Note: You don’t always have to type
npm run start
when you make a change to your script,nodemon
takes care of reloading when you save your changes.
Now focusing on the actual scraping, get the URL
of the website you want to scrape.
Axios takes this URL, makes an HTTP request, and then returns response data. This response data can be displayed in the terminal.
Effect this in your index.js
:
const url = "`[`https://coinmarketcap.com/`](https://coinmarketcap.com/)";
axios.get(url).then((response) => {
const html_data = response.data;
const $ = cheerio.load(html_data);
})
From the code above, you will notice that the response gotten from the HTTP request is assigned to the variable html\_data
.
Understanding Cheerio
In the code snippet above, you loaded the HTML elements into Cheerio using the .load()
method and stored it in the $
variable, similar to jQuery. With the elements loaded you can retrieve DOM elements based on the data you need.
Cheerio makes it possible to navigate through the DOM elements and manipulate them, this is done by targeting tags, classes, ids, and hrefs. For example, an element with a class of submitButton
can be represented as $('.submitButton'), id
as $('#submitButton')
, and also pick an h1
element by using $('h1')
. Cheerio provides methods like find()
to find elements, each()
to iterate through elements, and the filter()
method, amongst others.
Parsing the HTML with Cheerio
Before parsing an HTML page, you must first inspect the structure of the page. In this case, you want to pick the name of each Job title, Company, Location, and URL.

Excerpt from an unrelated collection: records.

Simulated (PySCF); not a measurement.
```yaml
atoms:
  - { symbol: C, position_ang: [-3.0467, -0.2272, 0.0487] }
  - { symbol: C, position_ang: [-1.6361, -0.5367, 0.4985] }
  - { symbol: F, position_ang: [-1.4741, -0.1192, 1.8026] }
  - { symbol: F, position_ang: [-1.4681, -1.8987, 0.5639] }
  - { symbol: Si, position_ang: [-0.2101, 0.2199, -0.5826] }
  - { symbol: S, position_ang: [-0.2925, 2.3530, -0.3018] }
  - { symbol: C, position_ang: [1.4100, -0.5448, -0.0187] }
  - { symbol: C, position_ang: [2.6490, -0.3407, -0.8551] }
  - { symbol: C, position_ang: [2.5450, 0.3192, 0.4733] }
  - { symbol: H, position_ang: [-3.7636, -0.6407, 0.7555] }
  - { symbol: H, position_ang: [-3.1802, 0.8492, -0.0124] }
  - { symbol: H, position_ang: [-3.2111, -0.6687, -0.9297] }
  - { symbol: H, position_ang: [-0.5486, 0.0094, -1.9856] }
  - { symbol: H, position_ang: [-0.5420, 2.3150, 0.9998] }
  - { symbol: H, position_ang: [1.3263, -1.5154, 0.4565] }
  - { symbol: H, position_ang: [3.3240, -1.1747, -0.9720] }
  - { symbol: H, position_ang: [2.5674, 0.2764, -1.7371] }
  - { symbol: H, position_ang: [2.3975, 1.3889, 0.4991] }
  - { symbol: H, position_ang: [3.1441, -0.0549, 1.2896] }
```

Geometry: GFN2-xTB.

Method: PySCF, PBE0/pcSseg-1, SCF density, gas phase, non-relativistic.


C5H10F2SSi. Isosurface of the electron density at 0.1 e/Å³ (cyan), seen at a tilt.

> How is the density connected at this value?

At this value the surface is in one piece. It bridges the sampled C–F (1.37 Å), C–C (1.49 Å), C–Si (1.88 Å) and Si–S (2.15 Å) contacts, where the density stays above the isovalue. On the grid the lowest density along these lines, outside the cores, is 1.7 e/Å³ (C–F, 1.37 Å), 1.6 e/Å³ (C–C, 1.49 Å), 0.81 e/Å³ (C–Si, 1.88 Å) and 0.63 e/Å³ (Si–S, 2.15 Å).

To pick the right selectors, you can go back to the opened URL and take note of the attributes you can use. You noticed that all the data needed is inside of individual <li>
; elements, so target that first and store it into a constant
.
const jobs = $('li');
With all the listings stored inside jobs, you can now go one by one and extract the specific bits of data we’re looking for. You can test your selectors right inside the DevTools to avoid sending unnecessary requests to the server.
Scraping the LinkedIn Profile
There are many ways to navigate to the next page, but with your current knowledge of the website, the easiest way would be to increase the start parameter in the URL by 20 to display the next 25 jobs until there are no more results and a for loop meets this functionality perfectly.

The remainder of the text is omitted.